As has been extensively detailed on our Pittsburgh personal injury blog, distracted driving has increasingly become a major focus of lawmakers at both the state and federal level. Earlier this year, U.S. Transportation Secretary Ray LaHood called texting while driving a "national epidemic," calling for a nationwide federal ban on talking or texting behind the wheel. Locally, Pennsylvania legislators recently strengthened the state's distracted driving law by making texting while driving a primary offense.
Pennsylvania is not alone: 38 states currently have laws that prohibit or restrict cell phone use behind the wheel. But in a new editorial, Pittsburgh Post-Gazette employee James Hilston says that has been no correlating decline in motor vehicle accidents, and that texting bans are therefore ineffective and unnecessary.

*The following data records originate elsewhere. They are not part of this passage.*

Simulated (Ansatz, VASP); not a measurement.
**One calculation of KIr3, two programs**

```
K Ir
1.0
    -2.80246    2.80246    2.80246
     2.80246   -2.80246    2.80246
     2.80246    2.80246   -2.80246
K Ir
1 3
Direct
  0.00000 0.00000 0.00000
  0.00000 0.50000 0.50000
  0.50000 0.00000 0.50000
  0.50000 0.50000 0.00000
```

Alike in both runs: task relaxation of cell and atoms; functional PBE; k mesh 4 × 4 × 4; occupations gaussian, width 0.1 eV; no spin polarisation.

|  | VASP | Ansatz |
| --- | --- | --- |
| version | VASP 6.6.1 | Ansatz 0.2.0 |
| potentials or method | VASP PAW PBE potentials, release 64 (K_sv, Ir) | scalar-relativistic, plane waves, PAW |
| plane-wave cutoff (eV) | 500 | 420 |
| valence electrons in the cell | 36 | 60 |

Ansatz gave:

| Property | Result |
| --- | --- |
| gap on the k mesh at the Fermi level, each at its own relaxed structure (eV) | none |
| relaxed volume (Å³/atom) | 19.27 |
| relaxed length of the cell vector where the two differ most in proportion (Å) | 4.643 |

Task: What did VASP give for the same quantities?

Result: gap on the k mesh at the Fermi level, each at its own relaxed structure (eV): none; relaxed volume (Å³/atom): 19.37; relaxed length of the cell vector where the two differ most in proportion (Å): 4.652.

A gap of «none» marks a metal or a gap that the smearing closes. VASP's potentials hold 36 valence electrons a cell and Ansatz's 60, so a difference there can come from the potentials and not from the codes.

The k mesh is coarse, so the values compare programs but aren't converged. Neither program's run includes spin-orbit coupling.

Researchers have repeatedly found that cell phone use significantly increases the likelihood of a car crash. For example, one recent study concluded that a driver who is dialing a cell phone is nearly three times more likely to get in an accident than a driver who is not using a mobile device, and a texting truck driver is 23 times more likely to be involved in a crash than a non-texting driver.
Hilston does not dispute that distracted driving is dangerous. However, he says, the issue is not so cut and dry. As the use of cell phones has increased, the car accident rate has declined. If texting while driving is really an 'epidemic,' he asks, shouldn't the opposite be happening?
Further, states with texting bans have actually seen an increase in car crashes following the ban's taking effect. It is possible that drivers are trying to hide their behavior by putting their phones in their laps, causing them to take their eyes off the road for even longer. But it is more likely, Hilston says, that texting bans simply don't work.
What do you think? Are texting bans effective, or are they unnecessary?